The dignified law chambers of Foley Square had never seen anything like it—even during the dramatic trials of Alger Hiss or the Communist Party hierarchy. Curious spectators stood for hours in pushing lines for seats to the small upstairs room, finally forced the committee to move down, to a big third-floor courtroom. There flashbulbs flared like heat lightning through the forest of television and newsreel cameras. From the judge's bench, mild-mannered Estes Kefauver presided with a firm hand, as Chief Counsel Rudolph Halley, an able, professionally annoying examiner, hammered at the unhappy witnesses. At Kefauver's right sat Maryland's judicial-mannered Herbert O'Conor, Wyoming's Lester Hunt and New Hampshire's pious old Charles W. Tobey, no lawyer, who glared with Yankee outrage at uneasy officials and sullen thugs, burst out at intervals to denounce the sinners, once with such eloquence that he moved himself to tears.

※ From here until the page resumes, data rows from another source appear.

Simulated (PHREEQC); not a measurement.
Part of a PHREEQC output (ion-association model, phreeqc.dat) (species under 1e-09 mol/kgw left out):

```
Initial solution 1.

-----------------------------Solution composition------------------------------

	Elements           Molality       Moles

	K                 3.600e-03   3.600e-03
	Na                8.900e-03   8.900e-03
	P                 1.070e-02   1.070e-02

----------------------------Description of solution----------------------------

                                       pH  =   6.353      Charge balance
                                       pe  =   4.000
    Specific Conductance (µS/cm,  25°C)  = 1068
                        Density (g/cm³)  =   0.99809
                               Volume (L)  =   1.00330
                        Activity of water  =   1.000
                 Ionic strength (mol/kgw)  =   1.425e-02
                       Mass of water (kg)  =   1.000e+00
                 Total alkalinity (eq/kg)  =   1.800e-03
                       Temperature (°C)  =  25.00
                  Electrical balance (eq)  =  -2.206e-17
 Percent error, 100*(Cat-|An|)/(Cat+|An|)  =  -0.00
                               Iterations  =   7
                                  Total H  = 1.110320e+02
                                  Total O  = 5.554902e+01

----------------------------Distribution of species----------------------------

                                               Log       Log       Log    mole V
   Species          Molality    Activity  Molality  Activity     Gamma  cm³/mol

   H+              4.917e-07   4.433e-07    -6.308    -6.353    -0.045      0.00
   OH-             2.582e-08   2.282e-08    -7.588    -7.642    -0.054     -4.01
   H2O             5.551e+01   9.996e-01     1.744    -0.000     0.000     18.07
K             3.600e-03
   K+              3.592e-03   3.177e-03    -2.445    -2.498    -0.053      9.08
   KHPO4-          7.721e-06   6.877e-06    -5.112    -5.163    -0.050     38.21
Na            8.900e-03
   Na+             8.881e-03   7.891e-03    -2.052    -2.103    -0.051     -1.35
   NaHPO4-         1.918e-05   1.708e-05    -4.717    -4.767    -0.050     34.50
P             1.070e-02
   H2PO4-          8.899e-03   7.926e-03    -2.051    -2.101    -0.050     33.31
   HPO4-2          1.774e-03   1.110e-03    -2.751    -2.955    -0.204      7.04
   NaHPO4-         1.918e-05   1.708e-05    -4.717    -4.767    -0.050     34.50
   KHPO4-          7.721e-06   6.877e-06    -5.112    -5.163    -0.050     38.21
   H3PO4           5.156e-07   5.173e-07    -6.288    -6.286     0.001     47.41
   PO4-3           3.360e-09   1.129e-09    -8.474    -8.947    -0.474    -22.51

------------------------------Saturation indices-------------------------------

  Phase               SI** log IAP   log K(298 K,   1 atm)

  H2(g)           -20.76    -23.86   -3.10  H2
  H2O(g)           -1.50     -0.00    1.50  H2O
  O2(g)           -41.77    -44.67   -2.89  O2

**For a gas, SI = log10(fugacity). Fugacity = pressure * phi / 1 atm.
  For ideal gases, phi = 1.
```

The Groundwork. Counsel Halley had carefully laid the groundwork for his case against Frank Costello. First he called in a grey, glib Manhattan lawyer named George Morton Levy, who runs Long Island's Roosevelt Raceway (harness horses). Witness Levy admitted unabashedly that he regularly played golf with Costello, Bookmaker Frank Erickson and an internal revenue agent named Schoenbaum, and under Halley's persistent prodding, told a tale of Costello, the Boss of Bookies. Levy testified that in 1946 the New York racing commissioner threatened to revoke the track's license if he did not get rid of the bookmakers who were operating there. Levy instantly thought of his golfing friend Costello, and hired him to keep gamblers away from the track. He paid him $15,000 a year for four years. Overnight, the bookmakers magically disappeared.

Then a garrulous, emaciated Republican politician named Charles Lipsky, who announced himself as a good friend of O'Dwyer's, added some illuminating details about Costello the Boss Politician.

Demanded Chief Counsel Rudolph Halley: "Based on your years of experience in politics in this city, did you believe it was necessary to get Costello's backing for your candidate?" Said Lipsky: "I did that. That's why I went to see him."

Two secondary villains—Joe Adonis, a sleek and handsomely sullen hood, and burly Bookmaker Frank Erickson—glowered briefly at the committee, answered no important questions, and departed, Adonis to his comfortable home in New Jersey, Erickson to his jail cell, where he is serving two years for bookmaking. The stage was set for the leading heavy of the piece.